This is the mail archive of the
gcc-patches@gcc.gnu.org
mailing list for the GCC project.
Re: [PATCH i386] Allow sibcalls in no-PLT PIC
- From: Rich Felker <dalias at libc dot org>
- To: "H.J. Lu" <hjl dot tools at gmail dot com>
- Cc: Jan Hubicka <hubicka at ucw dot cz>, Alexander Monakov <amonakov at ispras dot ru>, GCC Patches <gcc-patches at gcc dot gnu dot org>, Uros Bizjak <ubizjak at gmail dot com>
- Date: Fri, 15 May 2015 16:23:19 -0400
- Subject: Re: [PATCH i386] Allow sibcalls in no-PLT PIC
- Authentication-results: sourceware.org; auth=none
- References: <1430757479-14241-1-git-send-email-amonakov at ispras dot ru> <1430757479-14241-5-git-send-email-amonakov at ispras dot ru> <alpine dot LNX dot 2 dot 11 dot 1505151927170 dot 22867 at monopod dot intra dot ispras dot ru> <CAMe9rOq+gfTcCoY4AKefkZgysHr_XXOaCtOFWDro8OeT+mBUWQ at mail dot gmail dot com> <20150515194824 dot GB14415 at kam dot mff dot cuni dot cz> <CAMe9rOr3yQv-+cJxwp_YfNY=9G+FnV6=JdYh_T6kPDJtSA0fzg at mail dot gmail dot com>
On Fri, May 15, 2015 at 01:08:15PM -0700, H.J. Lu wrote:
> With relax branch in 32-bit, there are 2 cases:
>
> 1. PIC or PIE: We generate
>
> set up EBX
> relax call foo@PLT
>
> It is almost the same as we do now, except for the relax prefix.

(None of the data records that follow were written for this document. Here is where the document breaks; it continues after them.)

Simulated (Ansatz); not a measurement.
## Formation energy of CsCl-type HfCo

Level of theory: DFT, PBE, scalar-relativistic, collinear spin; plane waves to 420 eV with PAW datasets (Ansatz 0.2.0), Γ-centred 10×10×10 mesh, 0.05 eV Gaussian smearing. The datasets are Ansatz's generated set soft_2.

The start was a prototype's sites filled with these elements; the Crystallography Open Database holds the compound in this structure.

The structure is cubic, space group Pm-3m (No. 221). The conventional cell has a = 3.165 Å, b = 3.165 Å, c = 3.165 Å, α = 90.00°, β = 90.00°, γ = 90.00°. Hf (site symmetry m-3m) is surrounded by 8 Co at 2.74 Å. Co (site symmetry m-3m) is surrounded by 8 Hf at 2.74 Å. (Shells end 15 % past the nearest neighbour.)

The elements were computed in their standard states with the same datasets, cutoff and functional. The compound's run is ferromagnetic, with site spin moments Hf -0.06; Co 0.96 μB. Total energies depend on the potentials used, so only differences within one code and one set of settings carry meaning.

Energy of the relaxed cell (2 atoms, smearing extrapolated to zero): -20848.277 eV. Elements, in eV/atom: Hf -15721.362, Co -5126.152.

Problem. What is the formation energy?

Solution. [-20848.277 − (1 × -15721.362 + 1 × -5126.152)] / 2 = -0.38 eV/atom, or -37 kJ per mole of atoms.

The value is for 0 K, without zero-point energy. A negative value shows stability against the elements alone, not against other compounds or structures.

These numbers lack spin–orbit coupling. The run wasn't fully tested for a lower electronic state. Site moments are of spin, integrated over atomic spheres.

> If foo is defined in another shared library or may be preempted,
> linker will generate
>
> call *foo@GOTPLT(%ebx)
>
> If foo turns out local, linker will output
>
> relax call foo
This does not address the initial and primary motivation for no-plt on
32-bit: eliminating the awful codegen constraint costs of the
GOT-register (ebx, and equivalent on other targets) ABI for calling
PLT entries. If instead you generated code that sets up an expression
for the GOT slot using arbitrary registers, and relaxed it to a direct
call (possibly rendering the register setup useless), it would be
comparable to the no-plt approach. So for example:
set up ecx (or whatever register)
relax call *foo@GOT(%ecx)
and relax to:
set up ecx (or whatever register; now useless)
relax call foo
But the no-plt approach is still superior in that the address load
from the GOT can be hoisted out of loops, etc., resulting in something
like:
call *%esi
This could be valuable in loops calling a math function repeatedly,
for example.
Overall I'm still not a fan of the relaxation approach. There are very
few places it would actually help that couldn't already be improved
better with use of visibility, and it can't give codegen as good as
no-plt option.
Rich